Now that the frenzy over Michael Jordan’s participation in the White Marlin Open has faded, it appears that the one question no one thought to ask at the time was whether his chances of winning the thing would have been better if he had Scottie Pippen with him.
If you don’t know who Scottie Pippen is, and find the above more confusing than it is amusing — a frequent circumstance some readers tell me — then you don’t know jack about the NBA, which begs the question: why would you care where Michael Jordan goes fishing?
“News Alert! Michael Jordan has been spotted fishing in a two-quart saucepan at Exit 27 on I-95. Media crowd gathers!”
“As I always say,” Jordan told the quivering mass media, “there’s the bounce pass, the overhead pass and the EZ-pass.”
Don’t get me wrong, I genuinely admire anyone who’s the best ever at anything, and Jordan is that, but it would have meant more to me if I was a big follower of pro basketball, which I am not.
That and, possibly, a Jordan travel agenda that read, “1. Go fishing; 2. Drop by mayor’s place (which he did); 3. Pay off Dobson’s mortgage (which he did not).”
My lack of knowledge of pro basketball, as opposed to collegiate ball, about which I know just enough to throw money out of bounds at tournament time every year, is because I can’t play a lick and therefore am less interested.
I couldn’t dunk a doughnut with a ladder even in my best days, while I could field a hot grounder in baseball, and was just good enough to get the stuffing, and other more descriptive terms, knocked out of me in high school football.
Hence, my baseball/football preference, in that order, and my own amazement at being able to pull off a Scottie Pippen reference like I knew what I was talking about.

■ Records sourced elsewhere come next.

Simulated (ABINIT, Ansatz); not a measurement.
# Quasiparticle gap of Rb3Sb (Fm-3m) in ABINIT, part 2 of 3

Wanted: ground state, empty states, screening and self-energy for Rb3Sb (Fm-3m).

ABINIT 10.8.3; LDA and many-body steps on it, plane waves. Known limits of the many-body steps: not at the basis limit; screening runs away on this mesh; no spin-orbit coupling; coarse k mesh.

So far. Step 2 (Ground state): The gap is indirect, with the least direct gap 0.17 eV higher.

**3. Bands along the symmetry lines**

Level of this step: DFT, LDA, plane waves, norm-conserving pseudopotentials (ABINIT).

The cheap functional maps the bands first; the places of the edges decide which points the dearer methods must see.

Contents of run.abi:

I don’t. All I know is that Scottie Pippen was Jordan’s high-scoring right-hand man on all those championship Chicago Bulls teams, so it would follow, I thought, that …
Forget it. Hall of Famer Pippen was a small forward, a position that sounds incongruous to me considering that Pippen is 6-feet, 8-inches tall.
That’s like going to the movies and having the small popcorn delivered to you in a front-end loader.
Personally, because of my sports preferences, I would have been more ramped up if we had been visited by a baseball great. Say, Ted Williams, for instance.
He wasn’t the greatest ballplayer of all time — for my money it’s Willie Mays no matter what the Babe Ruthians say — but he was the last hitter to break .400 for the season.
Plus, he’s been wrapped up like a Mrs. Paul’s fish stick in an Arizona deep freeze these past 17 years waiting to be reanimated (no kidding).
It’s just an opinion, but if you really wanted to stir up a crowd, you would bring in a formerly dead baseball legend.
“Say, is that formerly dead Ted Williams?”
“It sure is, except now he’s the hitting dead, as opposed to the walking dead, or the base-on-balls dead. Cool, huh?
Not just cool, that would be huge.
PS. to Mr. Jordan. It’s just a small mortgage.